When we made the case for customer communities, we didn't delve too deeply into the aspects that make these communities so powerful for businesses and for customers. Ever since my colleagues Jen van der Meer pointed me to his blog, I have been learning a lot about figuring out relationships and influence factors from Dr. Michael Wu at Lithium.
In a recent post, where he talks about the work of Prof. Mark Granovetter in The Strength of Weak Ties, and lists the components of tie strength:
- Time: amount of time spent together
- Intensity: emotional intensity and the sense of closeness
- Trust: intimacy or mutual confiding
- Reciprocity: amount of reciprocal services
Build relationships on trust
Which is not the same as authority and reach and the main reason why media companies are not building communities. Trust is built on authenticity and transparency, which is the place where "us vs. them" becomes us and the transaction feels valuable.
Companies support customers in becoming better buyers when they are more accountable for their practices. Which hopefully makes for better buyers. And better buyers create more enthusiast evangelists; people willing to help companies make better products, or enroll other customers.
The other reason why this creates more value for the business is a greater number of loyal customers.
Engage reciprocity
Is another way to develop stronger relationships with customers. Dr. Robert Cialdini explained the psychology aspects of reciprocity, how people tend to want to return a favor. That's why companies that learn to give customers things to do, that let customers serve them, have a competitive advantage.
The social aspects are more important for you to understand than the technologies, especially if you're looking to see why customer communities work. They work because they engage individual participants at a personal level. When people do something, they are bound to talk about it.
And it is at that level that we connect with each other while the brand provides the context for that engagement.
Community as context
As defined by the business dictionary, a community is a:
- Self-organized network of people with common agenda, cause, or interest, who collaborate by sharing ideas, information, and other resources. Virtual communities consist of participants in online discussions on topics of mutual concern, or of those who frequent certain websites.
- Cluster of common interests that arise from association.
So you may find current fans and organize a space for them to meet each other, invite current customers and prospects to join in a space you have developed to help address common issues, questions, interests, or concerns. Doing that, helps you create context for a community to form.

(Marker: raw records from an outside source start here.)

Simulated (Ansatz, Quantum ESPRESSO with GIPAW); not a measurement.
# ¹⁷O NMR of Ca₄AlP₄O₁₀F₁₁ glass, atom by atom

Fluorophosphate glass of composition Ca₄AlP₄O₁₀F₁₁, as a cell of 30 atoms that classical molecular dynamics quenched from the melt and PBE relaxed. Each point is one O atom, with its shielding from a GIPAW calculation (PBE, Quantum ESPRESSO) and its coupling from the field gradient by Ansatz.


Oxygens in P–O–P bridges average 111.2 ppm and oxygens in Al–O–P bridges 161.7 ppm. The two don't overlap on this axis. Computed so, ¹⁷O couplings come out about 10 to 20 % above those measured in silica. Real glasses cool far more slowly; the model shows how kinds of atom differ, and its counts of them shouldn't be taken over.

Customer communities work because they engage reciprocity and help build trust, thus making social ties stronger. This however, doesn't happen overnight, and needs strong execution to pull off with sincerity -- "get me a community" means putting skin in the game at a personal level.
What will you do differently today?
[image from Forrester report on ROI of customer service for B2B]
If you enjoyed this post from Conversation Agent, subscribe, share and like it.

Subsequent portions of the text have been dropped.